Operations activity and outlook

We spent $85 million on development and exploitation activities, drilling and completing 22 gross (13.7 net) wells in the second quarter 2009, compared with 34 gross (27.9 net) wells during the first quarter 2009. We had an overall drilling success rate of 100% for the second quarter 2009. Our total capital expenditures, including leasing, midstream and corporate activities, were $124 million in the second quarter 2009. As commodity prices declined beginning in the third quarter 2008, we reduced our drilling activities. We currently have 8 drilling rigs operating across our portfolio, which we have reduced from 32 drilling rigs late in the third quarter 2008 in response to lower commodity prices. Although we expect our third and fourth quarter 2009 leasing, drilling and completion activities in East Texas and North Louisiana area to increase, our actual corporate expenditures for 2009 will remain at approximately $500 million as a result of the effects of the sale of 50% of our interest to BG Group combined with the impact of BG Group's funding of 75% of our interest in deep projects. We will continue to focus our capital expenditures in areas that will provide strong returns in the current commodity price environment.

We are continuing with plans to sell certain non-strategic assets during 2009. We completed asset sales of approximately $56 million through June 2009 and expect cash proceeds from asset sales and joint ventures in excess of $1.3 billion in the third quarter 2009. Proceeds of all sales or joint ventures will be used to reduce debt and allow more capital to be focused on our shale development and other activities.
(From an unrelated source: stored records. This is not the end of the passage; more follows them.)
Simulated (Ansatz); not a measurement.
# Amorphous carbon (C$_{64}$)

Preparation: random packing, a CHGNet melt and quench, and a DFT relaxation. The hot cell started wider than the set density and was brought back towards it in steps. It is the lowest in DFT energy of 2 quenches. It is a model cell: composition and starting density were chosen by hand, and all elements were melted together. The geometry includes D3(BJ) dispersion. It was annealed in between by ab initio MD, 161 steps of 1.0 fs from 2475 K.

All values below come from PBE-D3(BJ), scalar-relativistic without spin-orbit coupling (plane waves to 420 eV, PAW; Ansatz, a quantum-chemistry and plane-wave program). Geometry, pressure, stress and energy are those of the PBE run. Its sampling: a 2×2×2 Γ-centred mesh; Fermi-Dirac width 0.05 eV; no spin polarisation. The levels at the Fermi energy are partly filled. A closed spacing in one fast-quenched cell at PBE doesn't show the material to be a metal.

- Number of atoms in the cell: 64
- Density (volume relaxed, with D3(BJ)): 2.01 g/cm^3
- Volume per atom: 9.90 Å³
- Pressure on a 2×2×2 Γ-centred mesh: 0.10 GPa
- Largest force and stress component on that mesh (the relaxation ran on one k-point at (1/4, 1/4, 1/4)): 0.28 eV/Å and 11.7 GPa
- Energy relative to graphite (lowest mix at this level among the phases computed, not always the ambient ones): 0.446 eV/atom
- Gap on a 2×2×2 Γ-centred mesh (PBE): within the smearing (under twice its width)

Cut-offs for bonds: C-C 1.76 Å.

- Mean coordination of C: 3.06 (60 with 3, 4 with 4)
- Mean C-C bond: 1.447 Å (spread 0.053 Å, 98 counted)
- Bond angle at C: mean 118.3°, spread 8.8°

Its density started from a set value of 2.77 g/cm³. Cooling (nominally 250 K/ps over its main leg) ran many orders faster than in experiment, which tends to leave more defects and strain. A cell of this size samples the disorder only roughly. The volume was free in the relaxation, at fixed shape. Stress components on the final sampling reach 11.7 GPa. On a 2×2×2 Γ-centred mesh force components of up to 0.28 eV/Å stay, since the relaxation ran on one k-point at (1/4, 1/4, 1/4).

East Texas/North Louisiana

East Texas/North Louisiana is our largest division in terms of production and reserves, and our primary targets across this region include the Haynesville shale, the upper and lower Cotton Valley, Travis Peak, Pettet and Hosston formations. Currently, our emphasis is exploitation of our Haynesville shale play position. In East Texas/North Louisiana, we drilled and completed 19 gross (11.7 net) wells in the second quarter 2009.

Haynesville Shale

During the second quarter 2009, our horizontal Haynesville Shale development program yielded exceptional results with some of the highest production rates in the play. We also achieved significant improvements in operational efficiencies. We completed 7 gross (4.1 net) operated horizontal Haynesville wells during the second quarter 2009, and have 2 gross (0.9 net) currently in the completion phase and 6 gross (4.5 net) drilling. Our average initial production rates in DeSoto Parish were 24 Mmcf per day for wells completed during the second quarter, with a range of 21.2 -- 26.4 Mmcf per day. We utilized four operated drilling rigs and one operated spudder rig in the quarter and expect to add three additional drilling rigs during the third quarter 2009.

We also participated in 3 gross (0.7 net) non-operated wells in DeSoto Parish, Louisiana with initial production rates ranging from 14.4 to 24.5 Mmcf per day and 1 gross (0.3 net) well in Caddo Parish, Louisiana with an initial production rate of 10.2 Mmcf per day. At the end of the second quarter, we had interests in 2 gross (0.1 net) non-operated horizontal Haynesville shale wells, 1 in the drilling phase and 1 in the completion phase.

We currently have 12 gross (8.4 net) operated horizontal wells and 6 gross (1.2 net) non-operated horizontal wells flowing to sales. Production from our Haynesville wells recently reached a combined gross rate of 174 Mmcf per day (72 Mmcf per day net).

Our DeSoto Parish area has yielded some of the highest production rates in the entire play. The EXCO operated average initial production in DeSoto Parish is 24 Mmcf per day, with all of our wells having initial production rates in excess of 21 Mmcf per day. This high level of performance over a broad area underscores the consistency and high quality of the shale reservoir on our acreage and also demonstrates the effectiveness of our target selection and completion design. Our initial wells were completed with 9-10 frac stages and our most recent wells have been completed with 12-14 frac stages to maximize reserves and production by providing more contact with the fractured shale reservoir.

Our drilling times are improving and considerable operational efficiencies have been made. Our initial wells took 70 - 75 days from spud to rig release and our last five wells have taken an average of 48 days from spud to rig release. Our lateral lengths are now typically 4,500 feet and are designed to maximize the length in the target interval. Our completion operations are initiated immediately following rig release, and our pipeline construction runs parallel to our drilling operations. All of our operated wells have flowed to sales immediately following completion operations due to close coordination with our midstream business. Our midstream activity is progressing as planned with construction of a 36-inch pipeline header system and associated treating facilities. The 36-inch header system is designed to flow both EXCO and third party gas. We have firm transportation of 370 Mmcf per day in the immediate area, including our new commitments on a recently announced third party pipeline project scheduled to be completed in late 2009. We are well positioned in the play and have considerable growth potential with over 4.5 Tcf of potential Haynesville shale reserves.

Cotton Valley

In the second quarter 2009, we drilled 7 gross (5.2 net) Cotton Valley wells. Of the 7 gross wells, 1 gross (1.0 net) was in our Vernon area and 6 gross (4.2 net) were in the Holly field area. With current natural gas prices at the lowest levels in several years, we have elected to suspend most of the operated Cotton Valley drilling.

Appalachia

In Appalachia, we hold in excess of 1.0 million net leasehold acres.